Airplanes arrive on the sea, on the brink of the Chita Peninsula, a backwards J curling south from Nagoya. And halfway down it, there is a small city facing the gentle blue waves of Ise Bay, staring out at Chubu Centrair International Airport and the distant mountains of Mie Prefecture. It’s a fairytale village buried in gentle hills, the pottery town of Tokoname.
History of Ceramics
Tokoname was a center of Japan’s ceramics industry for nearly 1,000 years, even mass-producing clay pipes and tiles used all around the nation during Japan’s period of modernization. The only signs of those coal-smoke days, however, remain in the ruins of a few tall chimneys, battered monuments surrounded by collapsed furnaces and buildings overgrown with grass and flowers. These remnants of the past now clad the town: the narrow alleys and hidden groves that pockmark Tokoname’s historic heart feature enormous ceramic pipes studding steep walls. Meanwhile, the old brick kilns, rickety houses, hidden corner gardens and sleek modern homes all feel like they’re drowning in earthenware: decorated tubes, toilets, fanciful jars and bowls, cutesy cat statues, ogling frogs, chipped fragments.
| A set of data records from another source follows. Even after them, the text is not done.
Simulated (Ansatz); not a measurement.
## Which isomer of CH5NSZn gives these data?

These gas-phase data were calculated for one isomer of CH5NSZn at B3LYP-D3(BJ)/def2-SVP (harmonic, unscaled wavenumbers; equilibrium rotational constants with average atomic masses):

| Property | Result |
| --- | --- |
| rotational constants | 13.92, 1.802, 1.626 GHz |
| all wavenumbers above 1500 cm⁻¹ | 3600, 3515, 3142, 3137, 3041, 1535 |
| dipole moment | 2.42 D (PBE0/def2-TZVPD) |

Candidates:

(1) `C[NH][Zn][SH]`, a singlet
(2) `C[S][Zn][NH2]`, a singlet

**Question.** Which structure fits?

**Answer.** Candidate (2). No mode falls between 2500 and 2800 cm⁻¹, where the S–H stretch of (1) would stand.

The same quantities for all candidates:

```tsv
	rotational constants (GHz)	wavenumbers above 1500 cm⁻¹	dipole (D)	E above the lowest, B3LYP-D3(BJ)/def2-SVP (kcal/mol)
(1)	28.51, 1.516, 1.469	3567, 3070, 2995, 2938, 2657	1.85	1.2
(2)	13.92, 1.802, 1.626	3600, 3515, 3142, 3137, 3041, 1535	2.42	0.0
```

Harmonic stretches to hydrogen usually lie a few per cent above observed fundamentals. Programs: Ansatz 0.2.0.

“There is a culture of craftsmanship in Tokoname,” says Yasuhiro Oguri, an archeologist and curator at the Tou no Mori Museum. “I see the artisans working now as the same as the people who worked here 1,000 years ago. Tokoname is constantly giving rise to the new.”
This is a town that exists in between life and death, birth and rebirth. Wandering its famous Sanpo no Michi (walking path) today, among crumbling ruins of the past you will find third-generation potters, experimental artists and independently owned cafés. The wind whirling through the narrow streets brings scents of sea breeze, kiln fires and moist clay.
“Tokoname-yaki (Tokoname-style ceramics) has changed over the eras as it has adopted techniques from China, the West and so on,” says Toshifumi Sugie, owner of Morrina, a pottery and crafts boutique. In the back of Sugie’s minimalist, sleekly furnished store, he displays a treasured piece of representative Tokoname clay from each of the Heian, Edo, Meiji and Heisei periods: a dish, teapot, industrial pipe and plate respectively.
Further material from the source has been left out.